Tashiana Osborne’s post-baccalaureate resume is beginning to bulge.
The fall 2014 hydrology and meteorology graduate was just days into her internship at NASA’s Goddard Space Flight Center in suburban Washington D.C. when she was flown to San Diego in mid-February for a graduate school visit.
The offer Osborne says she is accepting: A fully-funded, five-year doctoral program in the Climate – Ocean – Atmosphere Program at Scripps Institution of Oceanography, University of California, San Diego. Part of her package includes the highly competitive San Diego Fellowship.
Founded in 1903, Scripps is one of the world’s oldest and largest centers for ocean and Earth science research and education.
Osborne expects to start school this fall. But first, she’ll need to survive a dangerous summer.
In late May, Osborne joined the Boulder-based Center for Severe Weather Research for a multi-agency effort called Plains Elevated Convection at Night (PECAN). She is chasing tornadoes on the southern Great Plains with atmospheric scientists such as Joshua Wurman, inventor of the Doppler mobile radar vehicle.
Osborne, who hails from White Bear Lake, credits Anthony Hansen, professor of atmospheric and hydrologic sciences, with helping jump-start her college career. During a campus visit at St. Cloud State, Osborne expressed concern about the math and physics demands of the meteorology program.
Hansen reassured her she would have support and that she would succeed.
“It helped so much to have mentors, advisers — people rooting for me,” Osborne said.
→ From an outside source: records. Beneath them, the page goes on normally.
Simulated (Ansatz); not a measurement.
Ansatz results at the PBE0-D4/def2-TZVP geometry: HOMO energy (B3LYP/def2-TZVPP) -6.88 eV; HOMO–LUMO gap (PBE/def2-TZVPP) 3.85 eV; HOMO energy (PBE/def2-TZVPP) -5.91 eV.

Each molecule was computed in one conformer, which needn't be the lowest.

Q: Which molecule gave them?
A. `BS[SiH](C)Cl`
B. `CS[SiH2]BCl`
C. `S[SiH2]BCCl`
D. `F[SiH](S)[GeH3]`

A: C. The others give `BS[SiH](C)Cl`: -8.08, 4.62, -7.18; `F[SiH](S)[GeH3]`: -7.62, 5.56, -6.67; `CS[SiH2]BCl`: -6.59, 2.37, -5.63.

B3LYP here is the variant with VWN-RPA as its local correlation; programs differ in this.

It was a staff member, Shahzad Ahmad, who opened her eyes to an array of St. Cloud State opportunities. The Multicultural Student Services director talked Osborne into a spring-break study trip to Nelson Mandela Metropolitan University in South Africa. Later, when a National Science Foundation climate change field experience to the Bahamas was offered, Osborne grabbed at the opportunity.
Then, last summer, Osborne launched weather balloons and studied atmospheric gravity waves with another mentor, Brian Billings, adjunct instructor in the Atmospheric and Hydrologic Sciences Department.
“I always thought of college as an adventure and also a journey,” said Osborne.
Looking forward, that journey could lead the 23-year-old into government service with NASA or the National Oceanic and Atmospheric Administration or, perhaps, a university teaching career.
For now, Osborne is adjusting to life on the 30-building, 10,000-worker NASA Goddard campus. One of two science journalism & multimedia interns in the communications office, Osborne does science writing for internal and external audiences.
Her first piece on the NASA Goddard website explains “Solarium” — floor-to-ceiling projections of solar imagery on exhibit at the visitor center. The projections document eruptions of burning gases up to 50-times the size of Earth.